The final Judgment and Order, following the Judicial Dispute
Resolution said this with respect to spousal support:[2]
13. The Defendant shall
pay spousal support to the Plaintiff in the sum of $780 per
month, payable on the 1st day of each month, commencing
September 1, 2000 and on the first of each subsequent month
until August 31, 2001, at which time such support shall
terminate.
The Appellant in fact made the payment of $6,000 per month on
August 1, 2000, and the payments of $780 per month for September,
October, November and December 2000. The Minister accepts that
the four payments of $780 are deductible. He disallowed the
$6,000 on the basis that in order to be deductible payments of
support must meet the definition of "support amount"
found in subsection 56.1(4) of the Income Tax Act.

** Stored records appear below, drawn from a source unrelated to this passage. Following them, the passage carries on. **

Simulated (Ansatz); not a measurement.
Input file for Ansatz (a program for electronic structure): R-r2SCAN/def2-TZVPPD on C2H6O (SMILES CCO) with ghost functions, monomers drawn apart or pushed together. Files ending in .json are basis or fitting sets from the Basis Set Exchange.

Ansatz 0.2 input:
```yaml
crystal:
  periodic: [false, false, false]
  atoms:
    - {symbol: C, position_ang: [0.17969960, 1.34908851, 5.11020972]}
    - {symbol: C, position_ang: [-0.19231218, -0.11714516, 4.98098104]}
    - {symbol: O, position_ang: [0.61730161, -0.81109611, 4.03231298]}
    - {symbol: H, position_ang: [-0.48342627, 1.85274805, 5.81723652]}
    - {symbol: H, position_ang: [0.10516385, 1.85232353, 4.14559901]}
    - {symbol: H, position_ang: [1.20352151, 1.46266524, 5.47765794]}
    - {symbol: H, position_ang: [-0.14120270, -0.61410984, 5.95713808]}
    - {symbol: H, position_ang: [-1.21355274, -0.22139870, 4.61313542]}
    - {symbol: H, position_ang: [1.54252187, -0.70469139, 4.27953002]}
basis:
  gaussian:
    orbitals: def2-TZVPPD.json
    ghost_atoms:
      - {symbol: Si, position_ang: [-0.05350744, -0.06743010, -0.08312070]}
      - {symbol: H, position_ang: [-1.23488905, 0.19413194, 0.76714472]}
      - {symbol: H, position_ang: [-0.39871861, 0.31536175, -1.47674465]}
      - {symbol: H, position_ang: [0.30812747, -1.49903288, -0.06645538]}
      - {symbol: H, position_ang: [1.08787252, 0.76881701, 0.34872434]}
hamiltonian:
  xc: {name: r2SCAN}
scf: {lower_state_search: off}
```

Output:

"support amount" means an amount payable or receivable as an
allowance on a periodic basis for the maintenance of the
recipient, children of the recipient or both the recipient and
children of the recipient, ...
The Appellant may only deduct an amount under section
60(b) if it meets this definition. The Minister disallowed
the $6,000 as it was not "... payable or receivable ... on a
periodic basis ...".
[3] The Appellant's position is
that the Court of Queen's Bench judge intended that the
amount would be deductible because she described it in the Order
as "spousal support". That may be so, but deductibility
of the amount turns upon the facts and the Income Tax Act
provisions, not the intent of the Chambers Judge.
[4] The present case is not one such
as Sanders v. The Queen[3] where the husband was ordered to pay
... a lump sum payment on account of support ... in the amount
of $3,500 within two weeks hereof to cover the period October 8,
1996 to December 9, 1996.
and the Court subsequently ordered him to pay $1,750 each
month effective December 9, 1996 as interim child and
spousal support. There it was obvious that the judge intended the
"lump sum" of $3,500 to represent two monthly payments
of $1,750, and despite the words "lump sum" they were
held to be periodic, and so deductible.
[5] The Appellant in this case
contends that the Court of Queen's Bench judge stated, in
effect, that the $6,000 amount was in lieu of costs, and that she
was "doing [him] a favour" by describing it as spousal
support.
[6] Both the Appellant and his
ex-spouse gave evidence as to what was said in Court, with a view
to characterizing the payment. I do not consider such evidence to
be useful. The terms of the Order have to be considered in
accordance with the words used in it. If written reasons
accompany the Order they may be looked to for aid in
interpretation, but oral evidence as to what was said by a judge
or anyone else may not. In any event, accepting that the $6,000
is spousal support, it clearly is not payable on a periodic
basis. There is no order for periodic spousal support to which it
can be related in order to characterize it as a single payment
combining a number of periodic payments. There was no earlier
Order for spousal support, and the later Order for $780 per month
commencing September 1, 2000 in no way relates to the
$6,000.
[7] I have considered the eight
criteria in McKimmon v. M.N.R.,[4] and the circumstances
surrounding the Order of July 31, 2000. There is nothing in the
evidence to suggest that the payment was intended by the judge to
be anything other than what it is, a lump sum payment. Lump sum
payments, as opposed to periodic payments, are not
deductible.
[8] The appeal is dismissed.
Signed at Ottawa, Canada, this 28th day of October, 2003.
Bowie J.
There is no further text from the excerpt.